Environmental Alert
(by Robert Stonestreet and Kip Power)
Two recent developments depict the frustration with regulatory roadblocks and concern with future costs that project developers often cite in working through Endangered Species Act (ESA) issues with the U.S. Fish & Wildlife Service (FWS). One illustrates the extraordinary delays that ESA permitting can create. The other is indicative of the ever-broadening scope of FWS authority.
On June 1, 2022, West Virginia-based Allegheny Wood Products, Inc. (AWP) filed a federal lawsuit against FWS and its Director, as well as the Secretary of the Interior, seeking a court order directing FWS to take action in an ESA permitting process that began 16 years ago and still remains pending. Allegheny Wood Products, Inc. v. U.S. Fish and Wildlife Service, Civil Action No. 2:22-cv-007 (N.D. W.Va.) (assigned to Judge Thomas Kleeh). According to the Complaint, AWP (one of the largest producers of Eastern U.S. hardwoods) began the process to obtain an Incidental Take Permit from the FWS in 2006 for a proposed project in Tucker County, West Virginia. Consistent with guidelines published by FWS, AWP started the process by submitting a draft Habitat Conservation Plan (“HCP”; a prerequisite to submission of a permit application) to FWS for review. Largely in response to comments from the agency, AWP had to revise the HCP many times, including at least 10 revisions in just the last three years. AWP contends that most of those revisions were in response to FWS comments that sought changes “to sections [of the HCP] that were previously agreed upon” or “foundational changes that should have been raised earlier.” Complaint, ¶28. As an example of the kinds of delays it has experienced, AWP notes that the FWS offered no response to its March 2013 draft HCP until March 2016.

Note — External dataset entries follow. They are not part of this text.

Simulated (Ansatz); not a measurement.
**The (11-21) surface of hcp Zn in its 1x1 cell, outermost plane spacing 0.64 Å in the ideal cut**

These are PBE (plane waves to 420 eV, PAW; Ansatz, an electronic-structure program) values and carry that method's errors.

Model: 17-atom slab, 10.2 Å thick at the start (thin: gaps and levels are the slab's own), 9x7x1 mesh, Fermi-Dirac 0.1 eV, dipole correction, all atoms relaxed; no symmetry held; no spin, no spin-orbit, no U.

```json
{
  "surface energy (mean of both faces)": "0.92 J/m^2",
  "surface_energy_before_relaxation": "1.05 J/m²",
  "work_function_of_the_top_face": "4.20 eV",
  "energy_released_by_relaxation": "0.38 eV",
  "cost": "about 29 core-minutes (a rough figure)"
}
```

Concerned that the FWS was intentionally refusing to advance the review process to the next stage, in December 2017 AWP unilaterally decided it was time to submit an Incidental Take Permit application, including the most recent version of its HCP. AWP also paid the required application fee and supplied an administrative “Environmental Assessment,” as required by the National Environmental Policy Act (NEPA). Four years later, AWP’s application remains pending with no end in sight. FWS has reportedly failed to comply with the deadlines set forth in its own timeline provided to AWP on August 4, 2020 to govern the completion of its review. Alleging violations of the federal Administrative Procedures Act, the Council on Environmental Quality’s NEPA regulations, and the FWS Planning and Incidental Take Permit Processing Handbook, AWP has asked the court to issue an order requiring that FWS complete its review of the AWP application by a date certain, retain jurisdiction over the case to oversee compliance with that order, and award AWP its costs and attorney’s fees in bringing the action.
AWP is not alone in its frustration over lack of action by FWS. On May 18, 2022, West Virginia Senator Shelley Moore Capito questioned FWS Director Martha Williams during a Senate hearing on the agency’s proposed 2023 budget (click here to access). Senator Capito inquired about significant delays in ESA permitting actions associated with highway development in West Virginia that have been pending before FWS since 2014. Rather than expand the agency’s budget to hire additional staff, FWS proposed that the State of West Virginia should pay FWS nearly $800,000 per year to fund additional staff to handle the State’s projects. Private businesses have also entered into similar agreements with FWS to pay the agency money in exchange for the assignment of staff dedicated to certain projects. In essence, both the states and private industry have to fund FWS to do its job in a timely fashion or else be stuck in perpetual regulatory limbo.
While FWS apparently lacks sufficient funding to handle its current workload, the agency recently proposed to expand its regulatory reach ever further. On June 7, 2022, FWS published a proposal to revise its regulations to authorize the agency to create populations of threatened or endangered species in areas where those species have never been known to exist. Historically, FWS has authority to re-introduce listed species into geographic areas within the species’ probable historical range, which are known as “experimental populations.” In other words, if the agency has evidence that a listed species once existed in an area, FWS can release the species to that area in an attempt to re-establish a population. FWS now seeks to expand the scope of eligible geographic areas to include locations outside of the species’ known historical range. FWS cites the impact of climate change on species and their habitats as justification for the proposed rule change. Under the proposed revised regulation, property owners and developers could face significant delays, or even outright cancellation, of projects in areas where FWS has chosen to attempt to establish a population of listed species. Comments on the proposed rule are due by August 8, 2022.
For questions about the Endangered Species Act and other environmental compliance issues, please contact Christopher B. (Kip) Power at (681) 265-1362 or cpower@babstcalland.com, or Robert M. Stonestreet at (681) 265-1364 or rstonestreet@babstcalland.com.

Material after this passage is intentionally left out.